The Miami Herald
October 21, 2001

 Haitians foresee profitable port

 BY YVES COLON

 ST. LOUIS DU SUD, Haiti -- Velome Smith is dreaming of big ships.

 Right now, along the southern coast of this peninsula with breathtaking views of the water and mountains, those ships are only a distant wish. It's been that way for
 decades now, since government officials shut down the few provincial ports, or let silt build up so that they became unusable.

 Smith knows the sea well, and the bounty it offers. The owner of two wooden boats, he makes his living fishing or ferrying goods between towns along the coast. The big ships, he knows, will change everything.

 ``They're going to open up the world to us,'' he says.

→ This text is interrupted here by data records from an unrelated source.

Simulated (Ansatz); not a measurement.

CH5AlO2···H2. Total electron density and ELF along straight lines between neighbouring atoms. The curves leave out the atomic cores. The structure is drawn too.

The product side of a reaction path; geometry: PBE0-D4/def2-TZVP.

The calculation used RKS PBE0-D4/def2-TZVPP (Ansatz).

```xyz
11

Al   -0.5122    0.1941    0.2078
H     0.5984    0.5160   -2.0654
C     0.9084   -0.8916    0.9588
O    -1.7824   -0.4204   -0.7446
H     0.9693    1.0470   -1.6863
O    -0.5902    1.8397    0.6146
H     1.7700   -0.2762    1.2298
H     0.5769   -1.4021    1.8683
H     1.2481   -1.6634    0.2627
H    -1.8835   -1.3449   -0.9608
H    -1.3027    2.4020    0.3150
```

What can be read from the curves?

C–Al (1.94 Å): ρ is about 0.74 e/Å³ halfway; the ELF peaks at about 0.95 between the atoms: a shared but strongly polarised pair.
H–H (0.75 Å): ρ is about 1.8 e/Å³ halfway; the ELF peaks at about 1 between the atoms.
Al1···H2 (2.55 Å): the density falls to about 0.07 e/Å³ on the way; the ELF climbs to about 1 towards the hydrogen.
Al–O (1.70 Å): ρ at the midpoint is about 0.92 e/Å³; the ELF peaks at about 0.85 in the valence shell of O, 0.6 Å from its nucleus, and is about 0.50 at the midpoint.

 That's why he bought into Le Port International du Sud, the company that's working to bring a deep-water port and an international airport to this isolated part of the
 country, a four-hour drive from Port-au-Prince, the capital. If successful, they will bring commerce to a region that's been ignored for a long time. There is some skepticism about the potential of the economy in the south.

 On this day, Smith wants to know what is holding up his dream.

 ``Everybody's been asking,'' he tells Ann Bayliss Hauge, making a sweeping gesture that took in the village and all the other homes on top of the hill above the bay.
 ``Everybody wants to know why the work stopped.''

 He is talking about the five-mile access road from the main highway that goes along the coast to a landfill that juts into the ocean, where the platform to the wharf will be. The grader that built the road was taken away several months ago. Then, nothing.

 Hauge, a Harvard-trained lawyer who has made Haiti her home for the past 18 years, was straightforward.

 ``We need to raise money to be able to complete the job,'' Hauge answers in fluent Creole, as the two stood on this remote beach while several men repaired and painted Smith's two boats.

 The group, she explained, spent nearly $1 million to buy land, to do technical and engineering studies, and to build the access road and the landfill. The grader was a
 resurrected bulldozer abandoned by the United Nations.

 ``We do what we have to do,'' Hauge says.

 As she visits the site, Hauge answers the same questions, stopping along the way to chat with fishermen repairing their nets, men sitting under sea grape trees.

 They're all waiting for the port. They want the port to be built -- and fast.

 ``A lot of young people here don't have jobs,'' Boidoil Clerjma says. ``We want this to be completed.''

 Before that can happen, Hauge's group needs to raise $5.7 million. That's a lot of money for an impoverished country like Haiti, but the idea doesn't frighten Hauge and her partners. The first slice came from investors such as Smith, who spent $300 on two shares, along with 1,475 others, among them doctors, lawyers and government employees who share their dream.

 Smith, and others here, didn't need much convincing when Hauge came around the first time. Since the road was built, their faith in Port St. Louis, and in the future of the region, has grown. Before the road, explains Smith, it took him nearly six hours to transport a sick villager by boat to Cayes, the nearest city.

 ``By the time we got there, that person would be dead sometimes,'' he says.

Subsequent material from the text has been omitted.